If all associated attributes of an intended primary key are identical, is it still a true primary key?
-
01-03-2021 - |
Вопрос
I'll start with an example. If I have a person
table with intended surrogate primary key Id
:
+----+------+------------+-------------+ | Id | name | DoB | SSN | +----+------+------------+-------------+ | 1 | John | 1901-01-01 | 111-11-1111 | | 2 | Jane | 1902-02-02 | 222-22-2222 | | 3 | John | 1901-01-01 | 111-11-1111 | +----+------+------------+-------------+
Note Id
s 1 & 3 have the same attributes; They both represent the same person.
Now from what we know about the theory behind what constitutes a primary key, which I think is well summarized here:
- The primary key must uniquely identify each record.
- A record’s primary-key value can’t be null.
- The primary key-value must exist when the record is created.
- The primary key must remain stable—you can’t change the primary-key field(s).
- The primary key must be compact and contain the fewest possible attributes.
Consider the first bullet, "The primary key must uniquely identify each record." In my example, I suppose whether or not each Id
does represent uniqueness depends on what's really supposed to be considered unique. A different database record? Yes. A different person (what the records are supposed to represent)? No.
So multiple Id
s represent what is functionally the same subject generating the data, present in 2 records. A "two to one Id" of sorts. I've not read anything that directly address the scenario my example illustrates, as is relates to what is or is not a PK.
- Does this example violate the theory behind what constitutes a primary key?
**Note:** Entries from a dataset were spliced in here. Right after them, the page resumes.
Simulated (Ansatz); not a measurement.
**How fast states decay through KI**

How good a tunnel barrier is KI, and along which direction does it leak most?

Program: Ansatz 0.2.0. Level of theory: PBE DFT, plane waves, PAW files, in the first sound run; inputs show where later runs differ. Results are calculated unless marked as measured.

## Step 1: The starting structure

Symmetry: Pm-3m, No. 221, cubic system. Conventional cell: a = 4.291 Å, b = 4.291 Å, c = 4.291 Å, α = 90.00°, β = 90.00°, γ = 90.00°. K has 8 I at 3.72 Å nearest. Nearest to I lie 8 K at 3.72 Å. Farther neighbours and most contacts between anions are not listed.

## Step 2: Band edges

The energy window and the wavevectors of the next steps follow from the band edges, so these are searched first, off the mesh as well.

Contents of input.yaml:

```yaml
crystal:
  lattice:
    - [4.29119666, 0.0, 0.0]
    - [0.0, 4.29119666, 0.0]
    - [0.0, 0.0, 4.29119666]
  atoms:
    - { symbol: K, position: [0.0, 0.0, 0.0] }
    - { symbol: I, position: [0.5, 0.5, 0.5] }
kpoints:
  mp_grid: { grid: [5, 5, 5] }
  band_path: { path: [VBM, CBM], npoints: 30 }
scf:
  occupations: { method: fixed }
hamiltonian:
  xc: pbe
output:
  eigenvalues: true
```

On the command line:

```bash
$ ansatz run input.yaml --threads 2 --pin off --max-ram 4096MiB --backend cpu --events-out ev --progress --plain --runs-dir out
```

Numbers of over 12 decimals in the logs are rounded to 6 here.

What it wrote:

- If not, does this example illustrate a violation of any larger principles of database architecture, or can this concept be reduced to something as simple as "duplication of data - clean it up"?
Many thanks.
Решение
The problem with this model is that you did not identify all candidate keys in the relation and did not enforce uniqueness of those keys you did not identify. In reality {SSN}
and, possibly, {Name, DoB, SomethingElse}
would constitute additional candidate keys.
Nevertheless, Id
is still the primary key of this relation, but it does not identify the entity that you expect(ed) it to. It does not identify a "person", but something else, e.g. "an occurrence of somebody entering person's data".